Process: “a series of actions or events performed to make something or achieve a particular result, or a series of changes that happen naturally” Source: Cambridge Dictionary
When used correctly, process modelling is an invaluable activity, and along with process maps can be a powerful way of communicating of what is happening or should happen. At its simplest it helps us to decompose a process into a sequence of steps, with a defined start and end, and understand the various events that trigger specific actions. They can also help us to identify the users (‘actors’) and what their involvement is.
This provides the basis for analysis and optimization.
However, it can be easy to fall down the path of over-complication, especially when it comes to drawing up a process. Meaning that instead of being helpful, they can be time consuming and not fit for purpose.

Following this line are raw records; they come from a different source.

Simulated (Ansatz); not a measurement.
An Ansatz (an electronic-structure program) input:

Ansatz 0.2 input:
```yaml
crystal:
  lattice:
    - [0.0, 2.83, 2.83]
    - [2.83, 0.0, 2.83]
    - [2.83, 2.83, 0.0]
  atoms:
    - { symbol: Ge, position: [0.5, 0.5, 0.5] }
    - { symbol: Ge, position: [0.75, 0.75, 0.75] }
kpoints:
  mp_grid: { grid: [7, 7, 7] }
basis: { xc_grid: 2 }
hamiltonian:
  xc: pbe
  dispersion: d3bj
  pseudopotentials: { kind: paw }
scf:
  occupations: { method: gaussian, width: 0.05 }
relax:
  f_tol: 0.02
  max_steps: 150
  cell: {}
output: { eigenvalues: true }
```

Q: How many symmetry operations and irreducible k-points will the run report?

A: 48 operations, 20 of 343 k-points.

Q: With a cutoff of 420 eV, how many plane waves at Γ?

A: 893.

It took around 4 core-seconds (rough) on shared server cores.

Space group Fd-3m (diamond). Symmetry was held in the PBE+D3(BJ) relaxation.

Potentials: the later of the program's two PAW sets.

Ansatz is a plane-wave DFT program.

Therefore, here are my set of 10 principles for working with processes, whether that be through a discovery activity to define an ‘as-is’ or through a design phase to build up a set of potential ‘to-be’ processes.
- Understand the purpose and why, before anything else — what are the models going to be used for? Is it to share with others to seek a consenus view on how something works? Is it to enable you to perform analysis activities off the back of? Is it to identify to a list of users (‘actors’) in an existing process?
- Consider your audience, and use notation frameworks sparingly. Notation frameworks such as UML and BPMN, can be helpful in the right circumstances. Especially as a ‘behind the scenes’ analytical aid. But, bear in mind, they often confuse many who haven’t had the same training.
- Focus on ‘just enough’, don’t let perfection be the enemy of good. Low-fi is generally fine, share early. Iterative process modelling is often the best form.
- Think about accessibility, when sharing process maps—not everyone may have a Visio or Lucid license. Consider the best tool so that everyone who needs to access it, can access it. If in doubt, export it as a PDF before sharing.
- Levels, know when you need them and when you don’t — you don’t need to model every level every time. However, you may need to understand something at a higher level first, before you can break it down further. All goes back to the purpose!
- Beware relying on previously documented processes — Beware of re-using or relying on the information in a previously modelled processes unless you have a robust process library, that is regularly maintained and with stringent change control. Processes have a shelf life!
- Consider sample size, like you would with any other type of research — there are documented processes, and then there are workarounds that users and customer actually do. Not everyone may approach or engage with it in the same way, so consider how many people you should speak to, in the same way you would with any other type of research activity.
- Talk to users who ‘do’ the process, not just the person who ‘owns’ the process. Expectations vs reality are often very different.
- Obsess over the events that trigger a process. They might be automated, such as triggered at a set time or upon a specific action being completed. They could be manual, triggered by an interaction from a user. Whatever, they are — invest time in understanding what they are, how they work and assess whether they’re helpful.
- Reference your contributors — its theirs, not yours — whether they’ve helped you to to understand how a current process works, or if they’ve been involved in designing an improved or new process. Not only is it polite, to reference those who you’ve collaborated with along the way, it‘s a helpful record when looking back. It may also prompt others, to suggest additional people who should be involved.
Lastly, remember processes are different to customer journey maps, service maps, business capabilities. Don’t be fooled into thinking that you don’t need to understand processes, if you have a good grasp on the customer journey or business capabilities. They provide different thinking and perspectives, and will uncover different information. Especially in discovery settings, processes are the closest you can get to understanding what is actually happening for all users involved. They also consider both visible and invisible triggers and events.